Photos of Lída Baarová

When going through the State Security investigation file No. V-553 LB, the lyrics from a particular song by Franz Friedrich Grünbaum could come to the researcher’s mind. Grünbaum sang in a Berlin cabaret in the 1920s: Ich hab das Fraul´n Helen´ baden sehn, in English: I saw a young lady in a bath …

The envelope of the aforementioned investigation file that was kept from July 1952 to May 1953 by the Regional Directorate of the State Security in Liberec against the Czech politician JUDr. Jaroslav Kratochvíl, industry and trade minister in 1940–1942, also included pictures of the Czech actress Ludmila Baarová-Babková. Kratochvíl and Baarová were close friends at the time Kratochvíl was a member of the government. On the reverse side of the photograph a date “VII. 40” (July 1940) was written. At that time Baarová experienced great success with her role in a movie entitled “Lady in Blue” (January 1940). Later that year, other movies where she played a lead role were introduced: The Masked Lover (October 1940) and Life is Beautiful (December 1940).
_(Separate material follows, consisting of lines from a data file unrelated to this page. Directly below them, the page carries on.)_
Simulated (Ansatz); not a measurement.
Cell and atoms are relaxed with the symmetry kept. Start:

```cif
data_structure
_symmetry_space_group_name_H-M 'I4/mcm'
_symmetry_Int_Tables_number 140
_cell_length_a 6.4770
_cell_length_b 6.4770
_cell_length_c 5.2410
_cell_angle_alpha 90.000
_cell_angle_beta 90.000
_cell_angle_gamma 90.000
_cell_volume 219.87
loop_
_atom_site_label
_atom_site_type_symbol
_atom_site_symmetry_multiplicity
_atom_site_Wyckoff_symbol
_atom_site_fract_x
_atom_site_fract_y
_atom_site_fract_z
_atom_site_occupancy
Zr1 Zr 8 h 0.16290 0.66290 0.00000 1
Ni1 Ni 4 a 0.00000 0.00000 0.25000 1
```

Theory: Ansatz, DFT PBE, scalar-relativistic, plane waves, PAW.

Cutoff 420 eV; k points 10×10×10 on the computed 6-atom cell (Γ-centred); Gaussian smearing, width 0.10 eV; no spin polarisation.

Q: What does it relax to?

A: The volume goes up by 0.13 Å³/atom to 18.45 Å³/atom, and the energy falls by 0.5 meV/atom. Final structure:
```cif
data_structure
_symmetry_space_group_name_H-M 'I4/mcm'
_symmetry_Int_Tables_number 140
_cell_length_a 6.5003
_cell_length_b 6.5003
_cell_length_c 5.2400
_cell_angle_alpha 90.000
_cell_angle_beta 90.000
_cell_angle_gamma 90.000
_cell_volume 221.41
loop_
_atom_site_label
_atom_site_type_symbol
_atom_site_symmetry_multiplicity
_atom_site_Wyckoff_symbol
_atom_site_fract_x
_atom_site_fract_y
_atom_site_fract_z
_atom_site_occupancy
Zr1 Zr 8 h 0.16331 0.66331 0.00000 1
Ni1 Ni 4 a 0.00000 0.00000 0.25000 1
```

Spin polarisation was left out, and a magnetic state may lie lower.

Unfortunately it was not possible to find out where the pictures were taken and who were the other two people. The investigation file V-553 LB only contains an accompanying letter that was sent together with the pictures in December 1942 from the State Security Service Headquarters in Prague to the Regional Directorate of the State Security in Liberec, where Kratochvíl was kept in pre-trial custody. According to the document, the picture could have been obtained in connection with the investigation of Ing. Dr. Emílie Laubová-Kinská (No. V-323 MV). It is interesting that there is no other mention of the pictures in the investigation file, either of Emílie Laubová-Kinská or Jaroslav Kratochvíl. It is possible that the interrogators wanted to compromise against Kratochvíl by pointing out the fact that he, as a member of the protectorate government, was in touch with Lída Baarová, an actress who was famous by her relations to important Germans. It is possible that the State Security didn’t use this in the end, because the collaboration with the Nazi regime or German security services was not confirmed in the case of Baarová. Jaroslav Kratochvíl, moreover, took part in the Czech resistance movement during the WWII and was imprisoned.

To make the picture complete, the fact didn’t help Jaroslav Kratochvíl at all. The communist justice conducted one of the subsequent trials against him as a follow-up to the fabricated cases against catholic intellectuals (1952) known as the Green International trial (Agrarian and Christian social party). Kratochvíl was accused because of his connections to the poet Václav Renč and writer Václav Prokůpek of participating in the creation of the Christian-democratic party, which allegedly prepared a state coup. Kratochvíl was found guilty of high treason and sentenced to 7 years in prison in December 1953. He wasn’t released until 1959.